[
https://issues.apache.org/jira/browse/HDFS-1855?page=com.atlassian.jira.plugin.system.issuetabpanels:all-tabpanel
]
Matt Foley updated HDFS-1855:
-----------------------------
Attachment: TestDatanodeBlockScanner_bug_v1.patch
In method blockCorruptionRecoveryPolicy(), 5 nodes are created, 3 with replicas
of a certain block. Two of those replicas, in the nodes at index [0] and [1],
are deliberately corrupted. Then it attempts to restart those two nodes so the
corruption will be detected.
The loop that is intended to restart both datanodes starts with [0]. But when
it restarts [0], it is removed from the MiniCluster's arraylist and re-added to
the end. As a result, [1] moves to [0]. But the loop then restarts the new
[1], which was the former [2], which doesn't contain a corrupt replica. As a
result, the corrupt replica in the former [1] never gets detected.
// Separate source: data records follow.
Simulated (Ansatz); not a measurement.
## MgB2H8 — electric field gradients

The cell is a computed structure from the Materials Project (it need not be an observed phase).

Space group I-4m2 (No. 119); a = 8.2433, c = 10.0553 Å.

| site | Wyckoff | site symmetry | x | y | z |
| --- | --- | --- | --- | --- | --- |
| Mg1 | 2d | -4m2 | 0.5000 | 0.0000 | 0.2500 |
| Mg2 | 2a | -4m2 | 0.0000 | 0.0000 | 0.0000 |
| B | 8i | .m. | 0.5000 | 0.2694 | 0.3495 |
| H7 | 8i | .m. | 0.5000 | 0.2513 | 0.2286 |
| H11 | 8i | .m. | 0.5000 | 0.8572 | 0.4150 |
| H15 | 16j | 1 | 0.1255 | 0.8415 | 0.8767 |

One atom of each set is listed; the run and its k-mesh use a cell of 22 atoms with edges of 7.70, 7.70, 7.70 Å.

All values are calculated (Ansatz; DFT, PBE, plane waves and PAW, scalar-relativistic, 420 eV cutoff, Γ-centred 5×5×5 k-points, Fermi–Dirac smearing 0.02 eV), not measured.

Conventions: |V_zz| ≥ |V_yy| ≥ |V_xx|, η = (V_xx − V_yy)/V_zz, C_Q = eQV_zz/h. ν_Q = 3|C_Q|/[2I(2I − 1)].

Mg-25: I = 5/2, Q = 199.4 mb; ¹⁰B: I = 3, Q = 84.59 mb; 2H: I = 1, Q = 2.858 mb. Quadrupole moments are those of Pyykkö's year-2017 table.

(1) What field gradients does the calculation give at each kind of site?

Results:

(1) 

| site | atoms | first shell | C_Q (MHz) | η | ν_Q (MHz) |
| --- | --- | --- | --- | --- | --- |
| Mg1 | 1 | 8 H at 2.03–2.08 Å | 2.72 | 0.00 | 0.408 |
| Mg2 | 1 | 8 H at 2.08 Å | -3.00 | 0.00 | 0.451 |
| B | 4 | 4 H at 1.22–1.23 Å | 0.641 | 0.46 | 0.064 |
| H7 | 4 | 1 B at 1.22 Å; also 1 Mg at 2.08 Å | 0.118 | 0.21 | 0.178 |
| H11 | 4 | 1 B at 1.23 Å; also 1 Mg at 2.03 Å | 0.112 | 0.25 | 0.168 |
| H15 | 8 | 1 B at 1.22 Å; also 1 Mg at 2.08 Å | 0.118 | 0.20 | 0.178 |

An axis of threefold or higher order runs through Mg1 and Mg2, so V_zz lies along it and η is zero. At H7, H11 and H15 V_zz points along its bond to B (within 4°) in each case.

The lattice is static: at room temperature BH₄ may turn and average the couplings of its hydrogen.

In resolving the corruption, one of two errors can happen, with probability
50%: Since the namenode thinks it still has two good replicas, it may pick the
corrupt replica as the source for re-replication. That will cause a checksum
error at the receiving node.
Alternatively, it may pick the one valid replica as the source, and replicate
it, and delete the bad replica from the original [0]. However, since it
doesn't know that the replica on the former [1] is corrupt, it never issues the
delete request. This causes the test case to time out on the wait for corrupt
replica deletion.
This problem is resolved by looping from high [1] to low [0], as is done in
certain MiniDFSCluster methods.
> TestDatanodeBlockScanner.testBlockCorruptionRecoveryPolicy() part 2 fails in
> two different ways
> -----------------------------------------------------------------------------------------------
>
> Key: HDFS-1855
> URL: https://issues.apache.org/jira/browse/HDFS-1855
> Project: Hadoop HDFS
> Issue Type: Test
> Components: test
> Affects Versions: 0.22.0
> Reporter: Matt Foley
> Assignee: Matt Foley
> Fix For: 0.22.0, 0.23.0
>
> Attachments: TestDatanodeBlockScanner_bug_v1.patch
>
>
> The second part of test case
> TestDatanodeBlockScanner.testBlockCorruptionRecoveryPolicy(), "corrupt
> replica recovery for two corrupt replicas", always fails, half the time with
> a checksum error upon block replication, and half the time by timing out upon
> failure to delete the second corrupt replica.
--
This message is automatically generated by JIRA.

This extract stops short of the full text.